Paleo-continental margin and relic fragment of the Bay of Bengal
Most geological and geophysical investigations so far carried out in the present study area were in isolation, which lead to restrain understanding of evolution of all geological features in a holistic view. In order to overcome this, we combined gravity anomaly data of both land and sea regions and then modeled with tight constraints for the purpose of delineating the nature of rocks and their evolutionary history. The crustal models determined along the E-W and N-S transects (Figs. 3 and 4) vividly show the presence of continental margin structure on east of the Singhbhum craton and south of the Shillong Plateau, which adjoins the ancient oceanic crust that evolved when India was drifted from East Antarctica (Fig. 5a). The gravity signatures, surface morphology, and crustal structures (Figs. 2, 3, and 4) suggest that the NNE segment of the continental margin was evolved in hypo-extended rift process in association with the magmatic activity, while the E-W continental segment was controlled by the Dauki Fault and may have evolved in a shear rift process, similar to the one identified on southern segment of the ECMI17,2.
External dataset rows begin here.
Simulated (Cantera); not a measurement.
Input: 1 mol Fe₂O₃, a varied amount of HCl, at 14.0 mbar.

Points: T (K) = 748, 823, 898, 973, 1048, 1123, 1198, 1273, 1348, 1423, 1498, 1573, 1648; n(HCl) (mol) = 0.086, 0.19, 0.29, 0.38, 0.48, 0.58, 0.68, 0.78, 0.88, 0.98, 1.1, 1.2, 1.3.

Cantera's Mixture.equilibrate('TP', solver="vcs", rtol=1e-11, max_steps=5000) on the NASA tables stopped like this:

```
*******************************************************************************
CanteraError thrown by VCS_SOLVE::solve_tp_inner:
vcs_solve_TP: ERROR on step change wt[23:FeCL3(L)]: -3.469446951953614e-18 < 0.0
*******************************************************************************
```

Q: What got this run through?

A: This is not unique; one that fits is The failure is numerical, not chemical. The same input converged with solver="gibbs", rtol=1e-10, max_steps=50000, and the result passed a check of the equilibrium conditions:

Considering the signatures of NNE oriented low gravity anomaly strip, magnetic doublet connecting the similar age (about 117 - 118 Ma) volcanic rocks of the Rajmahal and Sylhet, Seaward Dipping Reflectors, Talwani et al.7 proposed the second stage of a continental breakup between the northeast Indian Shield in the vicinity of Rajmahal - Sylhet Line and parts of the Kerguelen Plateau at around 120 Ma. At this stage, the Kerguelen hotspot had emplaced the Rajmahal and Sylhet traps on Indian Shield and facilitated another continental breakup between India and East Antarctica (Fig. 5a). The breakup not only splits the continental fragments (Elan Bank and parts of the Kerguelen Plateau) from the Indian Shield, but also transfers the conjugate parts of the oceanic crust accreted during M12n anomaly time - just older to M0 anomaly time to the Antarctic plate16,17,7. It is appropriate to mention that the paleo coastline in the northeast of India runs very close to the locations of Rajmahal and Sylhet volcanic emplacements, but currently lies far inside from the present-day Bangladesh coastline (Fig. 5a). This implies that there was a presence of passive volcanic continental margin segments east of the Singhbhum craton and south of the Shillong Plateau and an older fragment of the Bay of Bengal having an age of 120 Ma and less right beneath most of the Bangladesh territory. Both the E-W and N-S crustal models demonstrate the presence of thick continental crust adjoining the old oceanic crust of about 8-9 km thick (Figs. 3a and b). The basement rocks recovered in Maddhapara area of northwest Bangladesh (Fig. 1) show the presence of Paleoproterozoic tonalitic and granodioritic rocks having a magmatic age of 1722±6 Ma58. It is further found that the buried rocks in this area are separate and discrete micro-continental fragments58, which were emplaced when the Gondwana supercontinent was located in high latitudes of the southern hemisphere.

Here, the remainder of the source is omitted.